It’s sad to acknowledge but Vincennes has changed more in the last 20 years than in all the years between 1900 and 1981. Like most small towns across America, the Wal-Mart has replaced Main Street, the high school is no longer downtown, and new chain restaurants squeeze all but a few local independents out of business. While change is inevitable, Chrissie Hynde of The Pretenders did provide us with a vision of things to come in her early 80’s song “My City Was Gone”.
I went back to Ohio
But my city was gone
There was no train station
There was no downtown
South Howard had disappeared
All my favorite places
My city had been pulled down
Reduced to parking meters
A, O, Way to go, Ohio
While many of the stores, restaurants and buildings of our youth have disappeared, our memories of them remain.

Do you remember

The older gentlemen who played poker every day at lunch on the round card tables at the Billiard Room on Main Street? Not to mention the LP record-sized tenderloins and the pool tables upstairs? Today, if you stop in the “Other Place” in Westport you can enjoy a tenderloin sandwich on those same red tables.
When the Record Cellar was still ‘underground’ on Second Street, and ETC. upstairs was the place to buy the new polyester shirts and leisure suits made famous by John Travolta and Leif Garrett?
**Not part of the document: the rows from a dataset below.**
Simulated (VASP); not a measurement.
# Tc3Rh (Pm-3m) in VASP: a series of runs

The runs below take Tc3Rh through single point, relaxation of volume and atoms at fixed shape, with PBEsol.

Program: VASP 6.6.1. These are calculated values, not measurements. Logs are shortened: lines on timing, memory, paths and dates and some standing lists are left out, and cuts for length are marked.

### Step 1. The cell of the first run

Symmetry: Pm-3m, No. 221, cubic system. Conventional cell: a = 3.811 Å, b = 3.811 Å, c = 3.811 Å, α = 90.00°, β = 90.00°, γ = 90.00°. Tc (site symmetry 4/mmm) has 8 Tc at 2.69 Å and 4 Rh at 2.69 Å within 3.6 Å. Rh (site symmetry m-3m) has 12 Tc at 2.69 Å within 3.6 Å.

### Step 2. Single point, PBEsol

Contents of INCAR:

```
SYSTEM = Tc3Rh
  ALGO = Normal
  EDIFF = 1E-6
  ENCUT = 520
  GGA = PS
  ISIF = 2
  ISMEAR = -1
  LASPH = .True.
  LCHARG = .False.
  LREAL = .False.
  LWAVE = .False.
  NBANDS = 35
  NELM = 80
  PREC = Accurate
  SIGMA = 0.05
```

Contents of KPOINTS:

When restaurants were ‘local’ and the nearest McDonalds was in Princeton? Remember calling in your dinner order by phone at King’s Food Host located across the street from the Stoplight Restaurant? Ordering a mouthwatering “Topper” or “Big Chef” at Top Boy and Burger Chef? Having “Fish on Friday” at the Harmony Society? Enjoying the Norman Rockwell charm of Charlie’s Café, and a “Barnburger” from Burger Barn? Don’t forget picking up your birthday cake at Cake Creation?
When Byron Bobe’s Pizza House was located in a former grocery store on 10th & Main across from Smith’s Drug Store and Soda Fountain – home of the “cherry coke”, and Italian Village was on Second Street a few blocks south of Jim’s Hot Fish – ever wonder why their fish sandwiches tasted better than homemade? They fried them in lard.
When a former gravel pit reopened as “Sun & Sand” across the river on Hwy 50 near Lawrenceville? When Rainbow Beach was still round, and had sand and an island in the middle? And over on Washington Avenue, when George’s Handymart kept all the practicing YMCA football teams in Gregg Park loaded up on candy and frozen pop?
When your only ‘under-age’ entertainment options were three movie screens, a drive-in, a rusty go-kart track, pinball and video games, shopping at the Plaza, playing Euchre, cruising endlessly up and down 6th Street with a right turn on Main, and of course cow tipping and snipe hunting?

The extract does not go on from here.